Jean Jacques Millant is perhaps the most innovative and brilliant of 20th century French makers. This futuristic bow represents a high point in his craft – it’s a remarkable player and the condition is as new.
There are very few makers who succeed in re-imagining the violin bow, but Jean Jacques Millant had the confidence and the skill to do it. His work is always exquisite, but this personal model with the divided frog was really the first truly contemporary bow – and unlike so many design innovations, the aesthetic is completely successful.
Somehow this radical shape looks immediately natural – all parts complement each other, and the head and the frog soom to relate to each other in a way that you don’t see on a conventional frog.
Typically for Millant the head is a Peccatte model. The stick is of exceptional flamed pernambuco of a warm orange-brown, round section, mounts are gold and tortoiseshell.
The bow appears to be unused – there are no marks or defects whatsoever.
This is a visually arresting bow and uniquely collectable, but it’s also a tremendous player, much more in the vein of Henry or Simon than of the mid 20th century.
The sound is big, smooth and creamy. The frog design lends an unusual degree of stability to the stick, and the tracking is remarkable – these two things in conjunction add up to a bow which feels really secure, yet there’s also great clarity and articulation.

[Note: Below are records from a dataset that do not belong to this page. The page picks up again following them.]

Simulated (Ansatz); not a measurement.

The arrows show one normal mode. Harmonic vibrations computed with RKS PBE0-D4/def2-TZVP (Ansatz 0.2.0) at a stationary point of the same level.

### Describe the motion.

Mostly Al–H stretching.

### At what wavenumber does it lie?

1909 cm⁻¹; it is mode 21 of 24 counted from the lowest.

I took to this bow immediately – hard to pin down exactly what makes it special, probably it’s the absence of any weakness or irregularity. It does everything superbly, it can draw delicate wispy sounds out of the instrument but it also has big reserves of power and it seems impossible to over-play.
Slightly unexpected to find such a well-rounded “old school” sound in so radical package, but there it is – just a great bow!